Wednesday, January 14, 2009

Just how much is a trillion dollars?

What's a trillion dollars?

A trillion dollars = $1,000,000,000,000.

That's 12 zeroes to the left of the decimal point. A trillion is a million million dollars.

The U.S. government spends more than the entire Gross Domestic Product (GDP) of Australia, China and Spain combined. If you laid one dollar bills end to end, you could make a chain that stretches from earth to the moon and back again 200 times before you ran out of dollar bills! One trillion dollars would stretch nearly from the earth to the sun. It would take a military jet flying at the speed of sound, reeling out a roll of dollar bills behind it, 14 years before it reeled out one trillion dollar bills.

What is frightening is that government will continue to grow in America unless citizens prevent it. If government stays on the course it's been on for the past forty years without a radical change, the federal government will have a $10 TRILLION BUDGET by the year 2010.

Foolish politicians make pronouncements about the strength of the economy. The total debt obligation of the United States now exceeds 46 TRILLION DOLLARS.

American workers now net almost 30 percent less in real wages than they did in 1973. After taxes, two paychecks in a family barely equal the purchasing power one had thirty years ago.

The population of the U.S. is 303,824,640 (2008). Of that population, 16.5% are gainfully employed in civilian employment = 50,131,065. If we gave each gainfully employed person a million dollars, it would cost us $50,131,065,600,000. That's $50 trillion. Our national debt of $46 trillion is almost there.

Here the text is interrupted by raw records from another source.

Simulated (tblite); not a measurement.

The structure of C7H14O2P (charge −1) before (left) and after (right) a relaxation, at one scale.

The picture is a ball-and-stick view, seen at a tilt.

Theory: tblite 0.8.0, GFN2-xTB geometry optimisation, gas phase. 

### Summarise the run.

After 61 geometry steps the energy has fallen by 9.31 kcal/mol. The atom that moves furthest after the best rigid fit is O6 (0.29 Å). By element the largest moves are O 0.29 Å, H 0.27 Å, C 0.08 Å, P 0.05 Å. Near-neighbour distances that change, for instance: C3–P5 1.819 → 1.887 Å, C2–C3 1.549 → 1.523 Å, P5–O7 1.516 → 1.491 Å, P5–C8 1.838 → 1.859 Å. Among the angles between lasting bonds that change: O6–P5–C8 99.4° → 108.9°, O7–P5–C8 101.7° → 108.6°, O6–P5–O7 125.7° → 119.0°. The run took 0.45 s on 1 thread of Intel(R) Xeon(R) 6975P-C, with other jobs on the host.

If you had started spending one million dollars per day when Jesus was born, and continued every day until now, you are still short of one trillion dollars.

Now, some are talking about a $2 trillion stimulus package. If we just gave the $2 trillion to the working Americans, each would receive approximately $40,000. That would fix most mortgages, and maybe even allow most families to trade cars as well. Everybody gets fixed.

That isn't going to happen. Which raises the question, where will most of the $2 trillion end up?